Volvo Cars prepares to launch the first car without a key
Volvo plans to become the world’s first car manufacturer to offer cars without keys.
Volvo Cars is set to begin selling keyless cars to consumers in 2017, with Bluetooth-enabled digital keys replacing physicals keys.
The digital keys, available through a Volvo app on the consumer’s mobile phone, will do everything physical keys can do, including locking and unlocking doors, as well as starting the engine.
This new technology will also offer customers the possibility to receive more than one digital key on their app, giving them to access different Volvo cars in different locations.

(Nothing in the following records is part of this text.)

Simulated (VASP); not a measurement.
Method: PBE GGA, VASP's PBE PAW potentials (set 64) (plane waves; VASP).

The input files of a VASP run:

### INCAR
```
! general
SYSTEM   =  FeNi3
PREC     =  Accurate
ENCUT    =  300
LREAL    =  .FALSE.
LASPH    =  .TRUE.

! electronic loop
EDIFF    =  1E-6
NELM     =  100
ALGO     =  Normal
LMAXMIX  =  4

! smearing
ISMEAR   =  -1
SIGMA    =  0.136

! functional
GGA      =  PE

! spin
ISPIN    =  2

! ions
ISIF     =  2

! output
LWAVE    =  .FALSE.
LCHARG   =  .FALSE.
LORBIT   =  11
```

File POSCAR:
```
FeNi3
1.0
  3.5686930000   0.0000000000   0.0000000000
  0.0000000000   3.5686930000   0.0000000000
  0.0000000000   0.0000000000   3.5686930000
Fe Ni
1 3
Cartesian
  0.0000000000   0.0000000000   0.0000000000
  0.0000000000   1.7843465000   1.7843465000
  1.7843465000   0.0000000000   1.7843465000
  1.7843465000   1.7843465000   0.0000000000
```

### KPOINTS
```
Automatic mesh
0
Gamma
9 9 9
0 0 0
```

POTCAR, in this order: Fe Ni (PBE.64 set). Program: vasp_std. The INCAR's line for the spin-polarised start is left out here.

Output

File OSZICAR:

Using the app people could potentially book and pay for a rental car anywhere in the world and have the digital car key delivered to their phone immediately. On arrival a customer could locate the rental car via GPS, unlock it and drive away, avoiding the queues at airport or train station car rental desks.
Volvo Cars’ digital key means that sharing a car will become both simple and convenient. Volvo owners will be able to send their digital key to other people, such as family or friends, via their mobile phones so that they can also use the car.
“At Volvo we are not interested in technology for the sake of technology. New technology has to make our customers’ lives easier and save them time. Mobility needs are evolving and so are our customers’ expectation to access cars in an uncomplicated way,” said Henrik Green, vice president of product strategy & vehicle line management at Volvo Cars. “Our innovative digital key technology has the potential to completely change how a Volvo can be accessed and shared. Instead of sitting idle in a parking lot the entire day, cars could be used more often and efficiently by whoever the owner wishes.”
Volvo will pilot this technology in spring 2016 via its car sharing firm Sunfleet, stationed at Gothenburg airport, Sweden. A limited number of commercially available cars will be equipped with the new digital key technology in 2017.
“There are obviously many permutations when it comes to how this shared key technology can be used,” added Martin Rosenqvist, the new car director, special products at Volvo Cars. “We look forward to seeing how else this technology might be used in the future and we welcome any and all ideas.”
This technology is not completely new to Volvo, in 2015 the company launched the world’s first commercial offer to have online shopping delivered directly to the car, by providing a one-time digital key to a delivery company. Now the digital key technology will also be made available for customers.
Physical keys will continue to be offered for people who want them.
Volvo’s innovative keyless car technology will be shown for the first time at the Mobile World Congress 2016 (22-25 February) in Barcelona at the Ericsson booth.